Transactions do not support Upsert
Feature Request / Improvement
Given the issue #1759
I tried instead writing smaller amounts of rows but also wanted a guarantee that all rows would be upserted.
Tried wrapping upsert within a Transaction but noticed Transaction does not support upserts
Using 0.9.0 release
Thanks @suarez-agu for raising this. The transaction should also support upsert. Are you interested in contributing this?
I would like to take a look at this one.
@koenvo how's it looking? I'm also interested in this feature.
Thanks for the reminder. Let me finish this
thanks @koenvo looking forward to it!
@Fokko just curious, any eta on when this would land with next release?

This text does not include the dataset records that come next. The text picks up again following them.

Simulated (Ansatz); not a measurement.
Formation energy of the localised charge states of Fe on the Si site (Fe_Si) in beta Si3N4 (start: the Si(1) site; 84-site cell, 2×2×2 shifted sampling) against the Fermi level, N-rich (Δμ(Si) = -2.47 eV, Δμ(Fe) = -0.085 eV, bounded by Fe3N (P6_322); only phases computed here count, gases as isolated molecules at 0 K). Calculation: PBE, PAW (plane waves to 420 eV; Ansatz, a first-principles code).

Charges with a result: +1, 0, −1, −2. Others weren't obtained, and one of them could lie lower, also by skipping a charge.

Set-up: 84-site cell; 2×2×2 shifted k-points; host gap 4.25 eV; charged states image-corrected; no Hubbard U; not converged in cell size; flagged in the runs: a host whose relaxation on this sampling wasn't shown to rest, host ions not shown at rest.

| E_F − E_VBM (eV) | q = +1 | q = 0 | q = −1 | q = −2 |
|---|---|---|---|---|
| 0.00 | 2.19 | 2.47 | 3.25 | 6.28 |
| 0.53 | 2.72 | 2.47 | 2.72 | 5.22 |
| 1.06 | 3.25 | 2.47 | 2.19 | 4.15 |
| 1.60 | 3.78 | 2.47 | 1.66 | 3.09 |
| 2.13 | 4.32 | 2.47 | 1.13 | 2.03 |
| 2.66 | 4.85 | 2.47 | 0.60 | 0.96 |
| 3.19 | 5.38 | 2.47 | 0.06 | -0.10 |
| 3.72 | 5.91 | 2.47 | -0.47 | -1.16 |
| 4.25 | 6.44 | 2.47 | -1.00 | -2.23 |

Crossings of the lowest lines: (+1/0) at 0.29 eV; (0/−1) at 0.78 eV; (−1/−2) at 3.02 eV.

@koenvo just tried this out but wondering if it'd be possible to have upsert available while updating snapshot?
I'm hoping to implement upsert() for a workflow that uses the distributed write pattern as described here
Where the data is written into the table like such:
with table.transaction() as trx:
with trx.update_snapshot().fast_append() as update_snapshot:
update_snapshot.append_data_file(data_file)
Thanks!
The pattern you describing only does appends, right? In that case it’s easier to have distributed workers and a central worker doing the commits.
With an upsert you probably also have to delete data. When a delete is involved it’s harder as upserts get dependent on each other.
@Fokko what do you think?
I see, hmm, dang yeah I have a concern because I'm using a FIFO queue to process the data, but those have a limitation of 10 items per batch, so I want to try a regular queue with higher throughput, but that introduces possibility of duplicate events being processed (exactly-once vs at-least-once delivery). My thought was that using upsert would make it safe and wouldn't end up with duplicate data.
FYI tried this out in distributed write scenario where data files are serialized, then deserialized as described in link above, this is result when trying to do txn.upsert()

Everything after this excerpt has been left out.